Markets can’t go up forever… or do they?

Just when I wanted to write this article, markets went down. What a timing! But no, this is not a crash just yet.

I believe that there is no perfect answer to the question above, but let me say this: There might be a limit to growth somewhere, but I am truly not able to spot it and most certainly not any soon. I would even go as far as to say that the only way a limit could be found, would be due to our (humanity) own intervention which would include some kind of mass annihilation or a large-scale natural catastrophe that would wipe out a large chunk of humanity, infrastructure and destroy our gathered knowledge. But even this would not limit our growth, it would rather throw us back a little.

Technology is key

You see, a limit on growth has been predicted over and over again. But whenever we get to the point that we think “this might be it”, a new technological development comes along that puts us back to square one and I believe, that right now, we are just about to be put back to square one – again.

Hyping new technologies is kind of popular. Who among us would not at least hear something about the Apple Worldwide Developer Conference, Tesla, and Space X and it’s promising for an electrified future and space exploration. Even companies like Amazon, Netflix, and Microsoft change our daily lives in ways that our parents could not imagine. But all these developments are not only creating new ideas, they also fundamentally change the expectations in our daily lives, work, and social interactions.

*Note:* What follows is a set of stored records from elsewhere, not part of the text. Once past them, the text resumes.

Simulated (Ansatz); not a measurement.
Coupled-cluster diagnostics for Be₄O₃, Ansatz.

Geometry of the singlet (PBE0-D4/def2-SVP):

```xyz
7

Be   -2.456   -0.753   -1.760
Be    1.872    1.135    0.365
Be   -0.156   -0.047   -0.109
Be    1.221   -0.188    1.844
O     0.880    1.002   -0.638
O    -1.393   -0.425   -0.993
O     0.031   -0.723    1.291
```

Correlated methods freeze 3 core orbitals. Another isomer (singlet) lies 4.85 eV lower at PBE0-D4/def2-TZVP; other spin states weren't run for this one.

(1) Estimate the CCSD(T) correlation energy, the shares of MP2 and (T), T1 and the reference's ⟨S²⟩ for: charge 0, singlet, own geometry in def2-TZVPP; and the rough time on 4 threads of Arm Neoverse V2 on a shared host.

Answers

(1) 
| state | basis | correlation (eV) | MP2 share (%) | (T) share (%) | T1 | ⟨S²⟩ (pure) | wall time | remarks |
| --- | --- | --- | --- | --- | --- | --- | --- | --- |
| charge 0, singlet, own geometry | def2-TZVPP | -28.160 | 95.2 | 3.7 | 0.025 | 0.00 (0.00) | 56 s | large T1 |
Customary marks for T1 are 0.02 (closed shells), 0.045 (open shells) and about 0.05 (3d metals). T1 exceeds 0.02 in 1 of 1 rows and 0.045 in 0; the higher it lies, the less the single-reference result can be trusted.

I am not saying that it’s all great. I am saying that it changes things.

The amount of knowledge and experience that is now being shared, almost instantly across the globe with remote access to resources all around the planet, the development in robotics, artificial intelligence, improvements in health care and data analysis are creating an enormous potential. And we are just about to tap the tip of the iceberg. We are still very far from even understanding where all this can and will lead us to.


Just a look at this chart from Visual Capitalist (really appreciate your work!) shows where we are heading now: Ever-increasing automation, which goes hand-in-hand with the development of IoT (Internet of Things) and a dramatic change of future focus on required education, labor and career perspectives. Where will this lead us?

As long as we are going to explore, research and look for ways to improve our lives and ourselves, the economy will keep growing. And so will opportunities for investors. Understanding this basic principle is all you need to understand why you should be an investor and the sooner you start, the earlier you will be a true part of it.

Disclosure: I am invested in Apple & Microsoft.

Have a plan

It’s funny how humans deal with their own aspirations, and I don’t mean it in an entertaining way. One would assume that having an exciting goal or target ahead of us would already offer enough inspiration and motivation to do everything possible to get there. But for most parts, people tend to keep dreaming rather than actively working on achieving their targets.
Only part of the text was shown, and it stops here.